Precision Media Group leader Bob Sacks was an early adopter and claims to have America’s “Oldest e-Newsletter”. Five days a week you can open up your email and find three interesting and timely articles Bob has selected that cover a variety of trends and topics of interest to the magazine media business. Bob often includes his own insight and wit to many of the articles. On a regular basis he collects and then publishes the thoughts and responses from his readers.
Two weeks ago, I posted “Maybe We Should Rephrase The Question”, asking if perhaps it was time to stop lamenting the decline of the newsstand and instead see what was working and how we could replicate that on a grander scale. The post appeared in the newsletter and along with a huge lift in visitors to this blog, one of Bob’s readers responded to the post with a series of suggestions on lifting newsstand sales.
I’ve reposted the questions below along with my own answers. The questions are good and I hope they spark a discussion about what works, doesn’t work, and could work on the modern newsstand:
Question: What if there were five times as many places one could buy a magazine (not every magazine, but a magazine)?
At a national level something like that has happened – although not to the level you propose nor in terms of the quantity of retailers with mainline magazine racks.
There are many places now where the “newsstand” is a select group of titles that reflect what the retailer carries. Home Depot, Orschelns Farm & Home and Toys R Us are just three examples.
Twenty-five years ago, many chains in these categories did not carry magazines.
Question: What if we made the newsstand inconvenient? Like only one in a community instead of every line at the grocery?
You must be thinking that scarcity would drive up demand?

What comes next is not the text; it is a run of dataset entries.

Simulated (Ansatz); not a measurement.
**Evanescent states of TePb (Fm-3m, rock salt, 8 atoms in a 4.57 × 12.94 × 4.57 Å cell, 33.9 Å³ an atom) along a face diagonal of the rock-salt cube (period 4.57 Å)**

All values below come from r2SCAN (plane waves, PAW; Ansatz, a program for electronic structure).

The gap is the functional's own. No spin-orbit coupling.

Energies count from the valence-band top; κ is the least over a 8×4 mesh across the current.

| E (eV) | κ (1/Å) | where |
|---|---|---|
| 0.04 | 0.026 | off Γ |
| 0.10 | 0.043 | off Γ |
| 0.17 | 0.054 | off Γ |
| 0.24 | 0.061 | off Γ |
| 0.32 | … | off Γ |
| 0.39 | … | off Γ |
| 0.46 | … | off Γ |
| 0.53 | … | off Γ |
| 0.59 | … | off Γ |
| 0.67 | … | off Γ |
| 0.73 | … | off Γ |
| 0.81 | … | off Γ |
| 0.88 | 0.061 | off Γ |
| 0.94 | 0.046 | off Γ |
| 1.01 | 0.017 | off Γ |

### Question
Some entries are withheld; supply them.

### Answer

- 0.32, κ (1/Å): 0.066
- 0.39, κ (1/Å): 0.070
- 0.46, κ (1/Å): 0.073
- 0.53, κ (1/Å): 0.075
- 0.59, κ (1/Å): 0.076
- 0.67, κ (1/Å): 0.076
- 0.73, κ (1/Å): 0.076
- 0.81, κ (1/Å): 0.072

In some communities newsstands are scarce. But perhaps not in the way you are imagining.
The local wholesaler no longer exists and neither do the bookstores or newsstands that the company owned. Locally owned stores or regional chains (Think Arbor Drugs in Michigan or an IGA Supermarket) that used to carry a large assortment of magazines have been sold and merged into a national chain and the only place to get a magazine is at the Wal-Mart or Walgreens. Both now have smaller mainlines and checkouts.
The question isn’t so much scarcity of magazines so much as the dip in demand for newsstand copies of magazines and the changing habits of the shopper.
Question: What if newsstands were a drive-through?
Interesting! There is (or used to be) a “drive through” convenience store chain in northern Ohio. I do recall them on some “dealer guides” (remember those?) back in the day.
A more modern variation on that could be the “Pick Up” locations that the grocery chain Peapod has developed. But you’d have to have a committed program with the retailer. This means that someone in the current chain of delivery would have to think the idea is worth pursuing.
Frankly, it would be great (and simple) to include single copies of magazines in home deliveries of goods. My concern would be how to get the public to buy in and make it a habbit.
Question: What if magazines were sold in pairs of titles rather than one at a time at retail?
Clearly this question was asked by someone who has never seen an adult magazine “pack”.
Tongue now out of cheek: That is happening on some levels. Hearst sold a “pack” of their Fall Fashion titles this year in a gift box. Fantastic idea!
Local city publishers will often polybag a “Home” or “Fashion” supplement with their main title.
The real issue is always cost. Doing this isn’t cheap. ROI is not guaranteed. Think of the challenge if it were a case of “co-publishing” and two different publishers were involved.
And staffing. Having enough people around to make it happen is usually a challenge.
Question: How can we enhance the value of the single copy?
By charging a more realistic price for a subscription?
Question: What if single copies were sold and distributed monthly to people who meet for social reasons already?
A great idea! Let’s staff up!
In the audited circulation world, that can often be looked at as “verified” or some sort of club membership subscription – not single copy. Or it could also be some sort of paid bulk circulation. Again, the issue is finding the right group, selling them on the title, getting them to agree to a price that will pay for itself, and making the effort worth the while.
As an example, a sports book I once worked with had the great idea of selling the magazine as an added value to local sports clubs. Great idea. But hours of labor to find, locate and then sell the program to one local club would at best yield a hundred or more in a bulk delivery at a severe discount. It’s often a question of resources. Time, Inc. or Hearst may have the resources, a small circ title doesn’t.
Question: What if a fresh People magazine went home with every customer at a hair salon?
Joe Ripp is a little busy right now. And, see above for AAM circulation rules.
Question: What if a fresh copy of Real Simple went home with everyone who spent $50 at Home Depot the first week of every month?
See above. But I imagine that if an RS competitor is reading this….
Your timing is perfect! At a client meeting last week, we pitched this idea for a different title in a totally different retail environment. It is still on the tickle list so we’ll see where it goes when we meet with the buyer.
Question: What if newsstands become emporiums that sold what was advertised in the magazine(s) associated with the emporium?
If I’m reading this question correctly, you’re suggesting that a publisher try to compete with Wal-Mart in both physical and e-commerce?
If I’m not (reading this correctly), in reality one of the “pros” that we use when we pitch a magazine to a retailer for authorization is that the people who read the magazine will be in their stores looking at their wares and that the products advertised in the magazine are already in the store.
A more advanced variation on this theme can, and should be: Some level of cooperation between the publisher, manufacturer and retailer to bring potential readers into the store and purchase both the magazine and the ware. To varying degrees of success, publishers have attempted this. However, the idea is far more simple than the execution and it again, often comes down to a question of staffing and ROI.
Does Bob’s reader have some good ideas? Can we make some of this happen on the newsstand and will it lift sales?